Yugoslavia: the NATO Operation before Ukraine
Many
people who have come of age in this decade may know nothing about Yugoslavia or
may not even know that there was ever such a country. I have written several
posts about what happened there in the 1990s (see the notes below), and this
one will serve as an overview and a lens through which people can understand
what the NATO alliance began to do a few years later in Ukraine in the hope of
weakening and balkanizing Russia as it did in the Balkan region and the USSR
before that.
“I think that, unfortunately, Ukraine is
disappearing, but it’s our fault... We have to accept, in fact, a
narcissistic wound... The West must say, ‘Alright, we went too far. We
pushed. Russia responded, and we continued.’ It’s time to stop now.

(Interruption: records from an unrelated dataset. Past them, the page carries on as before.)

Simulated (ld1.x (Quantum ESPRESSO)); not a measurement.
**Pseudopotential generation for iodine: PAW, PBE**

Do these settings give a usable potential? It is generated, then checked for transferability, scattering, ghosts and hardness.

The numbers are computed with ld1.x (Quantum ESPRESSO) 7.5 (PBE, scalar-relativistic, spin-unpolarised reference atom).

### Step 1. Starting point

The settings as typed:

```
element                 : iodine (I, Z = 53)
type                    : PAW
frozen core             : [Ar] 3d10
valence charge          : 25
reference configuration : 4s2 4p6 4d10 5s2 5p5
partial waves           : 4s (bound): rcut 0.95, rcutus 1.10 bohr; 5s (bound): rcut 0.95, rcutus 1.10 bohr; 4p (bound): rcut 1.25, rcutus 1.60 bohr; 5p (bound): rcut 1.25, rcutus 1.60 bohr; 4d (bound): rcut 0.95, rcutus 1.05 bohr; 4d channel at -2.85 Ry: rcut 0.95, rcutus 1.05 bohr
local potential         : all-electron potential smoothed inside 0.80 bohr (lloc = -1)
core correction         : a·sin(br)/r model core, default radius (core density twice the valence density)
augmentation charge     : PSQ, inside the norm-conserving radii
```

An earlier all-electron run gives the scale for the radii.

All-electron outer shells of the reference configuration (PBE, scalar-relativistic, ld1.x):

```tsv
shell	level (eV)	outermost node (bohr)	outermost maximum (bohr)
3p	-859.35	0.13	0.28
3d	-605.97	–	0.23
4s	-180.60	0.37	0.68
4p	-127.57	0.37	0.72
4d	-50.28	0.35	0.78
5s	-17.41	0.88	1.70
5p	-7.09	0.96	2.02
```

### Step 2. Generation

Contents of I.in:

Otherwise, it could end very badly or last for years, with all the associated
problems for Europe... in Europe the energy crisis had been hanging over us
for years anyway. It was an American idea to cut off Russian gas, cut off
Germany from Russia etc., but it could be worse. We could have an exodus of
millions of people... This is where geopolitics hits its limits. My wish for
everyone [for the new year] is that they at least change their way of
thinking a little, grow a little bit, rise above the mediocrity, beyond the
pure will for domination that does not usually lead to anything worthwhile.” - Caroline Galactéros, president of Géopragma, Interview with Irina Dubois, December
19, 2022. |
Background
Yugoslavia
was located between East and West and was at the crossroads of the empires that
came into conflict in WWI, and at the crossroads between European Christianity,
Orthodox Christianity, and the Islamic world.
The
most significant event of the 20th century may be the Bolshevik revolution in
Russia in October 1917. This set the stage for the great conflict of the
century: capitalism vs. socialism. The capitalist countries (US, UK, France,
Germany, and others) reacted immediately against the revolution in Russia. The
most extreme reaction came later from Nazi Germany and fascist Italy in the
1930s and 1940s. In this conflict, Croatia allied itself with Germany and Italy
between 1929 and 1945 and founded the fascist nationalist movement known as
Ustasha. Serbia took the side of the USSR (with whom they had cultural roots
through the Christian Orthodox Church). Ustasha members murdered hundreds of
thousands of Serbs, Jews, and Roma as well as political dissidents in
Yugoslavia during World War II.[1]
After
WWII, the Balkan Peninsula was unified as a multi-ethnic socialist state called
Yugoslavia, led by Josip Tito. This was a tremendous achievement because, in
addition to the challenge of uniting such a religiously and ethnically diverse
region, there was the fact that Croatia had been a Nazi ally and had carried
out massive atrocities against Serbians, Jews, and other minorities. The Serbian
and Montenegrin partisans had put up a famous resistance with the help of
Soviet, American, and British allies. Twenty years later, the new Yugoslavian
state had become successful in providing good living standards, and it resolved
(or suppressed, as many would assert) historical tensions between Croatia,
Bosnia, and Serbia. Tito had bad relations with Stalin after WWII, and thus
Yugoslavia developed its own form of socialism independently, and it was more
open and friendly to Europe and the NATO nations. In fact, Tito had made
promises to NATO that he would block a Soviet advance if war broke out.[2]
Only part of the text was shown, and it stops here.